On Sunday, April 20, 2003, at 06:52 PM, Damian Conway wrote:
> Coercions are not behaviours of a given class. They are interactions
> *between* two classes. As such, they are properly implemented as
> multimethods. So instead of:
>
> class Foo {
> from Bar {...}
> }
> class Bar {
> to Foo {...}
> }
>
>
> my Foo $x = Bar.new; # Bar to Foo or Foo from Bar?
>
> we have:
>
> class Foo {...}
> class Bar {...}
>
> multi COERCE (Bar $from) returns Foo {...}
>
> my Foo $x = Bar.new; # means: my Foo $x = COERCE(Bar.new);

Agreed, that would be fine. My preference for "from" and "to" are
merely syntactic sugar, but the effects would be identical.
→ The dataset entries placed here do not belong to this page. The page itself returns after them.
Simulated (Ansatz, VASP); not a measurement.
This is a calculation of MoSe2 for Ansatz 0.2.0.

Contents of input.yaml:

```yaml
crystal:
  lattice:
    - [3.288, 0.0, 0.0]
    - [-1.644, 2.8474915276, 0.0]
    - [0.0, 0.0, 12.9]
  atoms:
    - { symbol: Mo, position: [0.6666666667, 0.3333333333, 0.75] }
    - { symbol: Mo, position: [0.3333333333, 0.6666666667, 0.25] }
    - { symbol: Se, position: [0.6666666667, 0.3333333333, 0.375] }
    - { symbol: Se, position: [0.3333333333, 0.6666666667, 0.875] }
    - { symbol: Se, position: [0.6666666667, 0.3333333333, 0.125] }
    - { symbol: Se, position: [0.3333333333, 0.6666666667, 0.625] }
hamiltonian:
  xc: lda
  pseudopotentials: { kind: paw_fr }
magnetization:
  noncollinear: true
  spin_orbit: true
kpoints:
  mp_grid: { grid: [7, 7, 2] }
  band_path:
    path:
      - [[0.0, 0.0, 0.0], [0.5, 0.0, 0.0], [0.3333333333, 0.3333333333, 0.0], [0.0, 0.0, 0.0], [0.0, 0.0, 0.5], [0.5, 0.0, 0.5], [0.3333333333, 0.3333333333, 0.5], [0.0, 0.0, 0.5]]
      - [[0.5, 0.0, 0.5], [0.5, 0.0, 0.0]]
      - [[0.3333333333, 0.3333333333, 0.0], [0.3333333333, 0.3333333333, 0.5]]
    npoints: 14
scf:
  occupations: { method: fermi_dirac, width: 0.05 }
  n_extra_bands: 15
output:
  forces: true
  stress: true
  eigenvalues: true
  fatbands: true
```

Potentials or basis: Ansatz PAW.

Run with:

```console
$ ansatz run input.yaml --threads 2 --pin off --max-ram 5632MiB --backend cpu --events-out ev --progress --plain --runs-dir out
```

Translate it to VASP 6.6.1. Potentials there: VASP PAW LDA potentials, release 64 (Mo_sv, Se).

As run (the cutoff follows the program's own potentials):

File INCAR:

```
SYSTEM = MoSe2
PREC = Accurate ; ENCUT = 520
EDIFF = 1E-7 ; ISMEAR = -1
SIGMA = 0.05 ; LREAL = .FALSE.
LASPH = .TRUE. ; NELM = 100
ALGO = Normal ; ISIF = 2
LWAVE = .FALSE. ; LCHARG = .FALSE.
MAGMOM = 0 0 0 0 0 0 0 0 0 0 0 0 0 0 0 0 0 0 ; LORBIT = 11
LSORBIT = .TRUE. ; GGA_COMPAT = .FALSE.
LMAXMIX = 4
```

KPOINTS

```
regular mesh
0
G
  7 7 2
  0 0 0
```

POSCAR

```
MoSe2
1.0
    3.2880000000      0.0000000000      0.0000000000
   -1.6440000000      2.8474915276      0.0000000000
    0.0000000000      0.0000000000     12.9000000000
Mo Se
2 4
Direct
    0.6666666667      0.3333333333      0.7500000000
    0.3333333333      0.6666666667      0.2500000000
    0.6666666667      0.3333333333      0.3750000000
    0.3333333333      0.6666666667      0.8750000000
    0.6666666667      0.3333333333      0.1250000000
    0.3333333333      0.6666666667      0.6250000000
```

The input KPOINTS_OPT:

> (which is a good reason for Larry to allow return types as part of the
> multiple dispatch resolution mechanism, IMHO ;-).

Yes, amen, please.

MikeL

Paul

unread,
Apr 21, 2003, 1:25:02 PM4/21/03
to perl6-l...@perl.org

--- Michael Lazzaro <mlaz...@cognitivity.com> wrote:
> > (which is a good reason for Larry to allow return types as part of
> > the multiple dispatch resolution mechanism, IMHO ;-).
>
> Yes, amen, please.
> MikeL

Sic quoque dico.

Or, in case my Latin sux today: "Ditto!"